Data processing and visualisation
Data is typically messy, poorly organised for analysis purposes, and difficult to interpret in its raw form. When it comes to understanding the risks, opportunities, trends and groupings hidden within it, a picture is worth a thousand words. The skills to effectively prepare, transform, explore and display data are vital for every data analysis practitioner.

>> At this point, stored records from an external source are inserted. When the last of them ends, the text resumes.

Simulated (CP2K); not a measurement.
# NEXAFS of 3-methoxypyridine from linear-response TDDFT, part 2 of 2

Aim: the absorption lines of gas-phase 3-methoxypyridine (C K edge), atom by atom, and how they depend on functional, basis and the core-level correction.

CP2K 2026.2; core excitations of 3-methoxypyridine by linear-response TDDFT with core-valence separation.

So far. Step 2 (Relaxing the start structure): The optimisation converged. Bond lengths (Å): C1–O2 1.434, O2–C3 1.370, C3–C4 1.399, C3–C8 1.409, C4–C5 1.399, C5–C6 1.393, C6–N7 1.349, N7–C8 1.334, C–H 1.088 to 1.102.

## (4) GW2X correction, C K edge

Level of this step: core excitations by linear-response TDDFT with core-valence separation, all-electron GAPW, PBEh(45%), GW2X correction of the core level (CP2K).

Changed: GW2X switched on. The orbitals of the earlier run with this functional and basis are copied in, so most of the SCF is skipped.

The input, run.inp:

This course builds on basic skills with R to provide analysts with a range of powerful tools to clean, prepare, explore, summarise, analyse, filter and search data, as well as a range of techniques to display data visually. These skills are fundamental for transforming data as it is often found in business environments into communication- and report-ready information.
Course outline
The data analysis component will present a range of data processing tools and techniques suitable for handling and transforming different data types and structures, alongside the R tools which support them, including:
- plyr
- reshape2
- stringr and other string processing tools
The visualisation component of the course will cover necessary statistical theory, as well as the tools for visualising time series, categories, risk, uncertainty and other relationships in data across many dimensions:
- Line plots
- Scatter plots
- Histograms
- Image plots
- 3D plotting
Different applications of format, shape, colour, and commentary to provide artistic, compelling and understandable visualisations will also be covered. R tools used will include:
- lattice
- graphics
- ggplot2
Who should attend?
This is a course for any data analyst. It does not require specialised statistical knowledge.
Course outcomes
Attendees will, by the end of the course, have in place a solid conceptual and practical grounding in tools and techniques for data handling, transformation, analysis and visualisation in a business context.
Course instructor
The course will be instructed by Presciient Director, Dr Eugene Dubossarsky. Eugene is a founder and Fellow of the Institute of Analytics Professionals of Australia (IAPA); Director, University of New South Wales School of Mathematics and Statistics Industry Advisory Board; and a recognised industry leader in Business Analytics. Eugene is an experienced, professional data miner of 20 years’ experience programming in R and its parent language, S.
Prerequisites
Attendees are recommended to have completed Presciient’s Introduction to R two-day course, or equivalent.